By Gamini Weerakoon
(January 31, Colombo, Sri Lanka Guardian) It’s been hard to avoid the “we told you so” comments ever since the election results started coming over the TV Wednesday morning. We were reading about democracy at dawn when our phone kept ringing and some of the cheer squad leaders of the incumbent regime were on the line.
“Where are you now? Under the bed?” asked a considerate but delighted colleague. We confessed that we had switched off the TV and were reading about democracy. He thought we were planning sabotage, or even worse things, and wanted to know what we were reading. We quoted from the matter before us, Winston Churchill: “The best argument against democracy is a five-minute conversation with an average voter.”
“That would have been said about him losing the elections after the last World War,” the proven prophet of January 26 said and hung up.
Masses as asses and pundits
Indeed: the masses are asses when they vote into power a government that we do not like and they are the repositories of profound wisdom when their choice of government coincides with ours.
The next day, in conversation with another prophet of the times, we were told: “Didn’t you hear? Follow the leader.” We said that the Leader that we have been writing to for some time was quite good enough and asked what his leader was going to do?
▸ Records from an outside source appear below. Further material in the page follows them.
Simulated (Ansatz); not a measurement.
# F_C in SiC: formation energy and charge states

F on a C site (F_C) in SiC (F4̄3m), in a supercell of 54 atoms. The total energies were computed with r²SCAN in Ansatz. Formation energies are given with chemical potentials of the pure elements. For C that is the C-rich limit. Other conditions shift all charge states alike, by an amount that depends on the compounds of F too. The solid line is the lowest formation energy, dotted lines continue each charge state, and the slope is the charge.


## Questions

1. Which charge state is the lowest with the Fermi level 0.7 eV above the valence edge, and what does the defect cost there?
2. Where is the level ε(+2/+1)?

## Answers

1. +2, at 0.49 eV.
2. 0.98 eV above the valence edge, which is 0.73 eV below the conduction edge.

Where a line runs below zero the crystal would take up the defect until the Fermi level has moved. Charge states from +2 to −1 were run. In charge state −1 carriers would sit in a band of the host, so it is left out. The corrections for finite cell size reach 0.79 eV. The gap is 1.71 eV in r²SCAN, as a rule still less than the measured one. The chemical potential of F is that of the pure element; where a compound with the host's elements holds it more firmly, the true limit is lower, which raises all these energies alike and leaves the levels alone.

Abolish the executive presidency which everyone around has vowed to do at some time or other?
“Of course not; we are going to amend it. We need it to tame those like your leader,” he contended.
But wouldn’t old JRJ, wherever he may be, be chuckling that his constitution is still very much useful to incumbent presidents? Chandrika vowed to abolish it and refrained during her two terms. Now that the present incumbent has been given a second chance will he really do it?
“Fonseka and his supporters are in an international conspiracy against the Rajapaksa government and they would not succumb to such temptations,” he shot back
A century-strong cabinet to continue?
Would the new presidency do away with the more than 100-strong cabinet of ministers?
“Aha!” the cheer squad leader exclaimed. “You want to collapse the government even before parliament is dissolved, with the hope that the ministers would cross over to the UNP?”
“But will you pledge that if you win the parliamentary elections — which you are cock-sure of winning — the new government won’t have a century strong cabinet?” I asked.
My colleague got philosophical. “You know very well that privileges once given cannot be taken back, It applies to coolies, peons, doctors, administrative service officials — one and all.”
“So, ministers, peons, coolies and administrative officers are in the same category?”
“Why not? They are all human beings?”
“Going on the same principle shouldn’t coolies, peons, doctors, nurses and the like be all given bullet proof cars, paid chauffeurs, and body guards?”
International conspiracy
“All this is sour grapes because Fonseka couldn’t win the elections,” he claimed. “It is also a part of an international conspiracy to resuscitate the LTTE abroad and make them finance an insurgency here once again.”
“But aren’t the Americans cracking down on LTTE bank accounts and haven’t they sentenced LTTE arms dealers to long term imprisonment?”
“That is eye wash. They want to charge our war heroes with war crimes.” “Wasn’t Fonseka also questioned about war crimes?”
“That is a part of the international conspiracy,” he argued.
“Does it mean that when Fonseka led his troops in the teeth of opposition led by Barack Obama, Gordon Brown and others he was a part of this international conspiracy?”
“Didn’t Barack Obama, Hillary Clinton, Gordon Brown and Robert Blake all help Mahinda win the elections by opposing his military offensive?
“Didn’t they make Mahinda appear like a Sinhala David standing up to Goliath? “Were shortages of rice in the Pettah wholesale market, the rise of prices in carrots, brinjals and gotukola all a part of an international conspiracy with the active backing of Fonseka and Ranil Wickremesinghe?”
“Don’t be stupid,” says our Rajapaksa cheerleader. “The price of food was not an issue at the elections.”
It makes us go back to that Churchillian wisdom: The best argument against democracy is a five-minute conversation with an average voter.